Thursday, June 28, 2012

Weekend in New England

                                  Photo by Mark Granieri

As was mentioned previously the Flemington Neshanock traveled to Massachusetts last weekend for matches with the Essex Base Ball Club and the Melrose Pondfeilders.  The two matches with the Essex Club were played at the Spencer-Pierce-Little Farm in Newbury on Saturday. 

The Essex Club has a reputation of being an excellent vintage club and based on the Neshanock's experience, the reputation was well earned.  The Massachusett's teams skill was no surprise, but the nature of the matches was not at all expected.  Strong Neshanock pitching and effective defense limited the local team to seven runs in one game and only four in the second, but it was more than enough as the Neshanock could muster only one run in the opener and were shut out in the second match.  Needless to say, no one on the Neshanock earned a clear score.

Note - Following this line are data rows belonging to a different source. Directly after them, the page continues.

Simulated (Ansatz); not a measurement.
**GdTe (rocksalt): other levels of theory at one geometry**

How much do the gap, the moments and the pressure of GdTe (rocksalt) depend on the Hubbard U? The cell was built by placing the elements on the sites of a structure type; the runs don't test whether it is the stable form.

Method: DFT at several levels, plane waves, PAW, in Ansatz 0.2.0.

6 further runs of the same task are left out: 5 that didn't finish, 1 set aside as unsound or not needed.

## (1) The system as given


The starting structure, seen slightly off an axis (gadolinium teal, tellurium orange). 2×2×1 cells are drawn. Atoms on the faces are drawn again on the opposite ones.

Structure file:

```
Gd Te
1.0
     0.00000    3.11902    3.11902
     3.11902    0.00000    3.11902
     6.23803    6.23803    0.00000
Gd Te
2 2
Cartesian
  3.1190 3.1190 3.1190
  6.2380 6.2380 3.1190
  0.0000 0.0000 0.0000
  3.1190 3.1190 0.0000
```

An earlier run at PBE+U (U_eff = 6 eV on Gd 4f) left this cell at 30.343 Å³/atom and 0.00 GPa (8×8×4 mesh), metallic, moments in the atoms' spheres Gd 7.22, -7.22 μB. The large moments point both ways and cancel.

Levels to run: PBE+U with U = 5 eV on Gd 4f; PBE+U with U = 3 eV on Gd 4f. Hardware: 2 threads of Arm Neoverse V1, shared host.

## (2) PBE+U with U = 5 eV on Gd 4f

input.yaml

Figuratively it was a long day, but that was far from the case literally as the first game lasted only 1 hour and two minutes and the second exceeded that by only 60 seconds.  In fact it took three Neshanock hits with two out in the ninth to extend the second game beyond one hour. Perhaps the only highlight for the Neshanock was Mark "Gaslight" Granieri's quick footwork in retrieving a ball that went into a nearby pig stye.  

Photo by Mark Granieri
(after retrieving the ball)

Fortunately the Neshanock had another opportunity on Sunday, this time at Fort Warren on George's Island in Boston Harbor against the Melrose Pondfeilders.  After a 25 minute ferry ride both teams entered the fort and began play on the huge parade grounds.  Things continued to look bleak as the local team took a 4-1 lead going into the bottom of the fourth inning, but the Neshanock staged a four run rally (double the number of runs scored in the preceding 21 innings) and went on to an 8-5 victory.  In the process, Tom "Thumbs" Hoepfner earned his first clear score of the season. 

With their confidence restored, the Neshanock scored early and often in the second contest and went on to a comfortable 17-5 win making for a pleasant ferry ride back to Boston followed by the car trip back to New Jersey.  Two Neshanock recorded clear scores in the second game with Dan "Sledge" Hammer earning his first while Dave "Illinois" Harris recorded his second.

Photo by Mark Granieri

Fort Warren, as Brad "Brooklyn" Shaw noted is probably the ideal venue for playing 19th century base ball.  Taking part in two games on this historic Civil War related site (the fort served as a prison for Confederate officers during the war) made me think about an ongoing discussion about how the Civil War either aided or impeded the spread of base ball.

The sheer size of the parade ground reinforced how other parade grounds at Union Army camps in Virginia naturally facilitated base ball games.  Certainly New Jersey troops played a lot of base ball prior to the summer of 1863 - I've read somewhere that only regiments from New York and Massachusetts played more base ball than New Jersey units - pretty good company.  I can see how such games could have marginally helped the spread of base ball in the more rural sections of New Jersey like Sussex County.  Young men from those areas who had never seen a game or even read about one would have had the opportunity to play in one which had to be addictive for some.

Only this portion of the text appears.